The Movement Strategy Center defines white supremacy as an ideology of white superiority that is ever present in institutional and cultural assumptions, assigning value and humanity to the white group while casting others as undeserving. Its near-identical wording to the Racial Equity Tools entry reflects a shared movement lineage. A separate "White Supremacy Culture" entry names the dominant cultural norms — perfectionism, urgency, worship of the written word, individualism — that carry it into organizations.
Audience notes
- Journalists and editors
- Keep the system and the people distinct. "White supremacy" and "white supremacy culture" name a structure (Sierra Club, RET, APA, MSC); "white supremacist" and "white nationalist" name a person or group (Color of Change). Sierra Club advises saying which sense you mean on first use so readers don't hear systemic racism as a reference to hate groups.
- Advocates and internal comms
- RET, MSC, and Sierra Club treat "white supremacy culture" as everyday institutional norms — perfectionism, urgency, individualism, worship of the written word — not robes and torches. Naming that culture is the point, but expect to define it; the sources agree it is easy to mistake for the hate-group sense.
- When choosing between "systemic racism" and "white supremacy"
- Sierra Club's strategy: introduce "systemic racism" first, then transition to "white supremacy" once the concept lands, because the latter "captures the nuance that white people benefit from systems of racial oppression." See the linked systemic-racism page for the paired treatment.
Synthesis
“White supremacy” is usable, standard vocabulary across the corpus — and every source that carries a real entry treats it as a term to use, not avoid. The sources agree on more than the recommendation. Racial Equity Tools, the Movement Strategy Center, and APA all define it first as an ideology of white superiority and then insist its reach is structural, not just attitudinal. RET is explicit that “while most people associate white supremacy with extremist groups like the Ku Klux Klan and the neo-Nazis, white supremacy is ever present in our institutional and cultural assumptions”; MSC’s wording is near-identical, reflecting a shared movement lineage; APA folds it into its structural-racism definition as the thing institutions “maintain.” SumOfUs, from the equity-writing angle, lists it among the terms racial justice activists use.

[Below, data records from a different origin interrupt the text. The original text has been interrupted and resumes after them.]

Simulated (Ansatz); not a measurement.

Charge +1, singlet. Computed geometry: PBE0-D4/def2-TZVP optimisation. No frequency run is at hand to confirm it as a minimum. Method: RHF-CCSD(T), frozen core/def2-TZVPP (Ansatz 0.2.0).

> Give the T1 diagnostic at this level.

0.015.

The distinction the sources insist on is between the system and the people. Color of Change defines the person-label “white supremacist” — someone who believes white people should dominate other races, including the KKK, neo-Confederates, and neo-Nazis — as a reporting term for describing groups accurately. Sierra Club draws the line most carefully: it separates organized white supremacy (hate groups, white nationalists, and “white supremacist terrorism”) from societal or systemic white supremacy, also called “white supremacy culture,” and tells writers to make clear which sense they mean so an audience does not read a reference to systemic racism as a reference to the Klan. RET and MSC carry parallel “White Supremacy Culture” entries that catalog the everyday institutional norms — perfectionism, urgency, individualism, worship of the written word — that the culture runs on.
The treatment sharpened over time. SumOfUs (2016) records the term as already in activist use; Color of Change (2020) supplies the journalist-facing person definitions during a period of heightened protest reporting; Sierra Club (2021) adds the explicit organized-versus-systemic strategy and the recommendation, when possible, to prefer “white supremacy” over “systemic racism” because it “captures the nuance that white people benefit from systems of racial oppression.” APA (2023) and the Movement Strategy Center (2024) round out the structural definitions. The cross-source picture is consensus on usage, with one shared caution: name which sense, the system or the people, you mean.
Audience notes
See the structured audience notes above: journalists should keep the system (“white supremacy,” “white supremacy culture”) distinct from the people (“white supremacist,” “white nationalist”); advocates should expect to define “white supremacy culture” rather than assume the hate-group sense; and writers weighing “systemic racism” against “white supremacy” can follow Sierra Club’s introduce-then-transition strategy.